New Jersey has passed a bill that will forge an alliance with some the nation’s most progressive states, including California, Massachusetts, New York, and the District of Columbia. The bill requires employers to pay a minimum wage of $15 an hour, a significant leap from the current rate of $8.86. While Democrats and Republicans do not always see eye to eye on many issues, few have been so starkly polarizing. Not a single Republican voted for the bill, which was signed into effect on February 4, 2019.
Critics of the new law do not contest that the increase is undoubtedly a fair boon to entry-level employees. However, many do question its prudence in regard to small business owners, who may not be able to keep their doors open after the law takes effect. The concern is that few will survive such a sharp increase to what is already an employer’s largest expense. Others contend that this will force companies to find more inventive ways to automize jobs, eliminating the need for a human employee all together. Still others are concerned that every salary will need to be increased proportionately in order to stay fair and equitable to mid-management and management employees.

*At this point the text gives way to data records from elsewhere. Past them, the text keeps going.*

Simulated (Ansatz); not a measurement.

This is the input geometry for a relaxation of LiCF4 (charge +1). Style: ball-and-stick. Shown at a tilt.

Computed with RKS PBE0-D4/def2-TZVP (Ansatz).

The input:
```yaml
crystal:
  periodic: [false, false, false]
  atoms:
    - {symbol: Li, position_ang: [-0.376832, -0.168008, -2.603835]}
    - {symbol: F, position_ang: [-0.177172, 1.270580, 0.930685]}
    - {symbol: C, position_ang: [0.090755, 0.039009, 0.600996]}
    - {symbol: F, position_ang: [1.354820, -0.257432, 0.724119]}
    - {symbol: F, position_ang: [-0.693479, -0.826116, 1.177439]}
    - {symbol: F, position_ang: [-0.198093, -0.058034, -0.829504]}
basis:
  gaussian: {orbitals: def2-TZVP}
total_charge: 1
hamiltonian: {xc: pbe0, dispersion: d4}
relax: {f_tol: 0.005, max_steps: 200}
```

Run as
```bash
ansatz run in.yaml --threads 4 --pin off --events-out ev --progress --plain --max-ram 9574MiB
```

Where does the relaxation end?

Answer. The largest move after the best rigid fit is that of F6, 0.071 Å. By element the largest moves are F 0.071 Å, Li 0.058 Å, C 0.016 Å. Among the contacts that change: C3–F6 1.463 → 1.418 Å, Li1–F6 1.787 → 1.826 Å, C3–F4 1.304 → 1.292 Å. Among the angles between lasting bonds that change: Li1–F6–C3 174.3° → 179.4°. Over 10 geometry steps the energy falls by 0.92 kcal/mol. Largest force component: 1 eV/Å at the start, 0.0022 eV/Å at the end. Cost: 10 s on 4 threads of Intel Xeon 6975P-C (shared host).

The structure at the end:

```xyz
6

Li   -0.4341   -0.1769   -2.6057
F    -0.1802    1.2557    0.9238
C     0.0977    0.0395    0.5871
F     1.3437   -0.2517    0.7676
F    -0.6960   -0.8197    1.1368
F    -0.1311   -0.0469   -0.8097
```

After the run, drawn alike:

On the other hand, proponents of the bill are confident that they struck a healthy and sustainable compromise between employer and employee. The increase is scheduled to phase in slowly over the course of the next six years, not to reach maturity until 2024. Employees will not see the first boost to their paychecks until July of this year, when it will jump to $10 an hour. Wages are then scheduled to rise $1 an hour every year thereafter. The law takes into consideration certain businesses that may not be able to survive the wage inflation and offers longer phase-in timelines. In addition, allowances for tip-based salaries, agricultural jobs and youth workers may not be subject to the increase.